For the following examples, assume the key is password and the plaintext 12345678.

a. The Online Encrypt Tool with Algorithm set to Blowfish mode ECB and Base64 Encode the output checked gives 2mADZkZR0VM=. I've been using this a my reference point, wise or otherwise.

b. The following Perl code uses Crypt::ECB and MIME::Base64

use MIME::Base64;
use Crypt::ECB;
$crypt = Crypt::ECB->new;
$crypt->padding(PADDING_NONE);
$crypt->cipher('Blowfish') || die $crypt->errstring;
$crypt->key('password'); 
$enc = $crypt->encrypt("12345678");
print encode_base64($enc);

This outputs 2mADZkZR0VM= with PADDING_NONE (which compares well with 'a.' above). However, when padding is set to PADDING_AUTO it outputs 2mADZkZR0VOZ5o+S6D3OZw== which is, in my mind at least, a bug as the plaintext is 8 characters long and in no need of padding.

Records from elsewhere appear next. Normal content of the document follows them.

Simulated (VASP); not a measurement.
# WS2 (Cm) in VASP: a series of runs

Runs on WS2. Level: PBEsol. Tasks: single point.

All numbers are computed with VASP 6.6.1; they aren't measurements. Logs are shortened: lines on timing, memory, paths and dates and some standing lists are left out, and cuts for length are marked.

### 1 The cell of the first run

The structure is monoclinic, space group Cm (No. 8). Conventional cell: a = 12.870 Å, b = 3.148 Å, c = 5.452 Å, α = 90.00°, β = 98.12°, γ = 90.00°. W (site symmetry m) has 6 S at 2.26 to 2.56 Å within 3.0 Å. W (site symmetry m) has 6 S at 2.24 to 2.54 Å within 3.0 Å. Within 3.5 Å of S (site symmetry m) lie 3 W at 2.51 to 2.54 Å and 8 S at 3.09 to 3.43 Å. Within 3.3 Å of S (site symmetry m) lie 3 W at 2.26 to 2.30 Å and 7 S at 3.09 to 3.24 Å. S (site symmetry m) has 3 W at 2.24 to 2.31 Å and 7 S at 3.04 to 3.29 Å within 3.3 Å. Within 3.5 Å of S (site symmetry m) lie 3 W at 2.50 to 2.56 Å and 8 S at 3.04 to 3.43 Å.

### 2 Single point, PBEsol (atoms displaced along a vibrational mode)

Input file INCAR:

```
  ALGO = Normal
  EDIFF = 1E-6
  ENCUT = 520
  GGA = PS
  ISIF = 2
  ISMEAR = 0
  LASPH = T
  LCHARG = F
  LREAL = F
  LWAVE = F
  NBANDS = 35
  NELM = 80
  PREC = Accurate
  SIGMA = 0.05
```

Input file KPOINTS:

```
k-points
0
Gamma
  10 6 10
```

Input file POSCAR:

c. If I use Crypt::Blowfish as below

#! c:\perl\bin 
use Crypt::Blowfish;
use MIME::Base64;

my $key;
my $plaintext;

$key = "password";
$plaintext = "12345678";

my $cipher = new Crypt::Blowfish $key; 
my $ciphertext = $cipher->encrypt($plaintext);
my $encoded = encode_base64( $ciphertext );
print $encoded;

then I get 2mADZkZR0VM= which matches 'a.' above. Trouble with this module though is that one has to segment things into 8 byte chunks for encoding; it has no chunker of its own.

d. If I use the source at http://linux.die.net/man/3/bf_ecb_encrypt (which I did for a recent PHP ext project) then I get the same answer as 'a.'. I'm inclined to trust this code the most as it's in use in SSLeay and OpenSSL.

e. The BlowfishEx.EXE in DI Management's Blowfish: a Visual Basic version with PKCS#5 padding gives 2mADZkZR0VOZ5o+S6D3OZw== which is the same as the Crypt::ECB results with PADDING_AUTO. With Padding set to None I get 2mADZkZR0VM= which matches 'a.'

I've partly answered my own question writing this: looks like I just have to modify DI Management's code for the VB6 project. And maybe suggest the same to the writer of Crypt::ECB.

But the question remains: is there a trustworthy blowfish reference platform?

+8  A: 

Your problem doesn't seem to be with whether they implement the Blowfish algorithm correctly. In the "no padding" variant, they all seem to produce identical results.

That leaves a question of whether an 8-byte input should be padded at all. The answer to this is pretty simple: PKCS #7 requires that there is always at least one byte of padding added to the input. The reason for this is simple: on the receiving end, there needs to be an unambiguous way to remove the padding. In the case of PKCS#7, the value of the padding bytes is always the number of bytes of padding that needs to be stripped off by the recipient.

So, when you receive material that's been padded with PKCS7, you decrypt the block, then look at the last byte in the decrypted output, and remove that many bytes from the block. Without a block of padding on the end, the receiver would normally look at the last byte of actual data, and whatever value that byte happened to contain, strip off that many bytes (though it should probably tell you there's a problem if the number is larger than 8). In any case, to assure correct operation, there must always be at least one byte of padding. In your case, that means the input gets expanded out to 16 bytes instead of 8.

Jerry Coffin
Exactly right. If you didn't pad 8 byte plaintexts, then on the decoding side you couldn't tell the difference between a 7 byte plaintext with a byte of padding and an 8 byte plaintext that happened to be the same.
caf
@Jerry, thanks very much indeed. That makes a lot of sense and clarifies things enormously. Definitely a big green tick for you!